India has sought new versions of about 100 drones worth US $2 billion, both armed and surveillance from US to counter recurring incursions by Chinese troops.
India had requested for latest Avenger drones used for combat to counter China and Predator XP category surveillance version for internal security issues and terrorist threats, PTI reported quoting industry sources Tuesday.
However, while talks in this regard have accelerated in the past few months, the United States has not made any formal commitment or given a public indication pending India’s application to joining Missile Technology Control Regime (MTCR).
Italy, which is upset with New Delhi’s treatment of its marines, appears to have currently blocked India becoming a member of MTCR.
However, both Indian and US officials are confident that they would be able to get through the last hurdle in the next few months, thus making them possible to take the defence trade which would include armed drones to the next level.
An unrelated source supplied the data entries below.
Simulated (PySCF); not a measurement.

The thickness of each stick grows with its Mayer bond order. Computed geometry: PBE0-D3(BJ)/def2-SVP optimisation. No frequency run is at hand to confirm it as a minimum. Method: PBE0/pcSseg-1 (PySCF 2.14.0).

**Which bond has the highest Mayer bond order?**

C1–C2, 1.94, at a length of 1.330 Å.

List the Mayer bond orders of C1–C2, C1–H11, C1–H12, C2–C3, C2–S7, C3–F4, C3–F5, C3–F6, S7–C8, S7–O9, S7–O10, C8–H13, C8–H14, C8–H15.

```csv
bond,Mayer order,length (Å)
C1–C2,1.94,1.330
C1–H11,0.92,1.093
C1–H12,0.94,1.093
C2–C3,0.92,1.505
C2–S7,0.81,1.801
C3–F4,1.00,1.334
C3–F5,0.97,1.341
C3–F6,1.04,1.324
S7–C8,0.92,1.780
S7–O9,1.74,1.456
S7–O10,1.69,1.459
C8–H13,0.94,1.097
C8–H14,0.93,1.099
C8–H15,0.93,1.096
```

“Yes, General Atomics Aeronautical Systems Inc is aware of India’s interest in Predator-series Remotely Piloted Aircraft (RPA),” Vivek Lall, chief executive of the US and International Strategic Development of General Atomics told PTI.
General Atomics Aeronautical Systems produces Predator series of remotely piloted aircraft.
“Due to US export laws, the US government has to approve the export of a Predator-series RPA to the Indian government. GA-ASI remains very encouraged by the recent India-US bilateral engagements at the highest levels and we are hopeful that we can play an important supporting role in these discussions,” he said.
“Predator-series RPA could provide a world-class Intelligence, Surveillance and Reconnaissance (ISR) capability for India which would include both high-definition radar and Electro-optical/Infrared (EO/IR) coverage along India’s borders,” Lall said in response to a question.
Additionally, the RPA can perform humanitarian aid/disaster relief surveillance over both land and sea, said Lall, who had previously played a key role in US sale of high tech military assets to India during his stint at Boeing.